Maybe there is some factor i am missing here. There HAS to be a case where the audience became such a powerful force on dictating what stays and what is removed from a work in the same way that Joss want us to believe (as you said, it CANT be the horror movie fans or else the twist is just plain silly)
I could say that the Mass Effect 3 Ending fiasco is sort off close to this, but its a videogame and it was more about the developers (not the marketing) lying to the fanbase. And lets not forget that Joss cant make a social comentary on something that was released yet.
edited 22nd Jul '12 4:23:40 PM by Diabolo
Remember that this film was shot three years ago, back when movies like Saw and Hostile were popular and iconic and dominated the horror market. This happened right after the Japanese remakes were popular (hence the J-Horror sacrifice), which in turn was after Slashers had a resurgence in popularity (and Slasher films operate on very similar principles to "torture porn" films). Also remember that they wouldn't have turned those movies into franchises if they didn't make money, so yes, there were people asking for movies like that. Enough people for Saw to get Lord-knows-how-many sequels.
Really, the fact that its distributor went under was the biggest blow against this movie, since it meant that it didn't see release until after its commentary had become irrelevant.

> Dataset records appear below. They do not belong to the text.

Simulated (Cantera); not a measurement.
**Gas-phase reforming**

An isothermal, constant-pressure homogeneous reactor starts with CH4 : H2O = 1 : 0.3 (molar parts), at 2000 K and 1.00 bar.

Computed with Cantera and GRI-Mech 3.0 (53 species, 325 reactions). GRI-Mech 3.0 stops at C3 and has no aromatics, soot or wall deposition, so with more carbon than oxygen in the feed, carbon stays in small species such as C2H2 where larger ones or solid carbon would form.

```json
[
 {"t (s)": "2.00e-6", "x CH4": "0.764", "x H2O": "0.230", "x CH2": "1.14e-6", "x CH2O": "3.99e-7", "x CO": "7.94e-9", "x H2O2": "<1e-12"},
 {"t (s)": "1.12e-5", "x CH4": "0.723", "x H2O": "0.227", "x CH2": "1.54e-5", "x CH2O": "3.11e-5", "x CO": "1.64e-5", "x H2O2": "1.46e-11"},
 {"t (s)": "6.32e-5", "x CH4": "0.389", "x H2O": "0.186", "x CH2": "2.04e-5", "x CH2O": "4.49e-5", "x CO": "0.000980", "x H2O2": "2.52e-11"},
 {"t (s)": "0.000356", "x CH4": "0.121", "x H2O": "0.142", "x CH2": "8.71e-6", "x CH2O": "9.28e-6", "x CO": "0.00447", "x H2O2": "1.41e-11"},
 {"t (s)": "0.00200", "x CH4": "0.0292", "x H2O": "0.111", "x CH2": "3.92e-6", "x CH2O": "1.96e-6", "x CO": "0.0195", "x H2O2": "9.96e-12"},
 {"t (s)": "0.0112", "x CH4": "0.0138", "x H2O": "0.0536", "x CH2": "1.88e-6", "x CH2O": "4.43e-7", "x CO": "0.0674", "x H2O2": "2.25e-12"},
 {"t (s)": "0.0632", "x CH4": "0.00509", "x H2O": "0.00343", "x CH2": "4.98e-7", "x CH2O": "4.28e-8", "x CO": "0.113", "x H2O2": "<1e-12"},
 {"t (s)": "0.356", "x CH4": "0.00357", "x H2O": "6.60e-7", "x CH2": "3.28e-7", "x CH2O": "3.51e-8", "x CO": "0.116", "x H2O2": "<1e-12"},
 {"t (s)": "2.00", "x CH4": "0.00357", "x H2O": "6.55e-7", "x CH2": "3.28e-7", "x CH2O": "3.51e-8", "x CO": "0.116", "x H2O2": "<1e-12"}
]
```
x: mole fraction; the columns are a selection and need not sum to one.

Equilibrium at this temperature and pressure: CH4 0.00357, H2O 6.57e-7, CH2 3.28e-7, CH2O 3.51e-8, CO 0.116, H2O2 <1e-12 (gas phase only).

What audiences want definitely shapes what movie studios put out, it just doesn't always happen immediately and often comes with some misinterpretations of what the audiences want. But, generally speaking, if there aren't a whole lot of people who like a certain kind of movie, then movies of that kind will sell poorly and filmmakers will stop getting funding to make them.
At any rate, I didn't see the main target of this movie's satire as horror fans. Yeah, the Ancient Ones represent horror movie audiences, but they're almost completely off-screen and only elaborated on near the end. What it was really satirizing was filmmakers who get so wrapped up in catering to those audiences that they just rework the same, proven formula over-and-over, sacrificing their artistic integrity. Just replace "filmmakers" with "Control Room guys", "audiences" with "gods", and "artistic integrity" with "moral integrity".
I love how you say: "often comes with some misinterpretations of what the audiences want" THAT is something that resonates well with the Eldritch Abomination representation of the movie because, as you know, these creatures are "beyond comprehension", so its easy to see how "the artist" would see "the audience" as something that they barely understand.
However, it is still hard to believe that in this day and age, the barrier between "the artist" and "the audience" is still bigger than the Berlin Wall. Its actually insulting, really, on how these people still have to play guesses on what the audience want. They cant so narrowminded into thinking that we, "the audience", doesn't know what we want.
"What it was really satirizing was filmmakers who get so wrapped up in catering to those audiences"
But there is no real harm in NOT meeting whatever criteria the audience want. We can't SNAP the fingers and Unperson the planet nor even the artist if they fuck up, especially if that kind of need was already meet before with other works of art. This kind of twist would work if we understand what happens in both sides, how does "the artist" see "the audience" and vice-versa. Why would HIS world (real or mental) be destroyed if this is not done?
In a way, "the audience" does have power of life and death over "the artist". If the film sucks, if nobody buys tickets to go see it, then the studio loses money. And for movie studios, money is all that matters. Money is life, in a very literal sense. Studios have banked their entire well-being on a single blockbuster. Some succeed, some fail and kill the studio, like what happened with Orion.
There is no such thing as a "filmmaker". Movie making is a group enterprise.
edited 22nd Jul '12 9:56:37 PM by Lawyerdude
What we obtain too cheap, we esteem too lightly.

So, it says there was a Reaver (Firefly) as one of the monsters? Does anyone know when that was / where that was?
Read my stories!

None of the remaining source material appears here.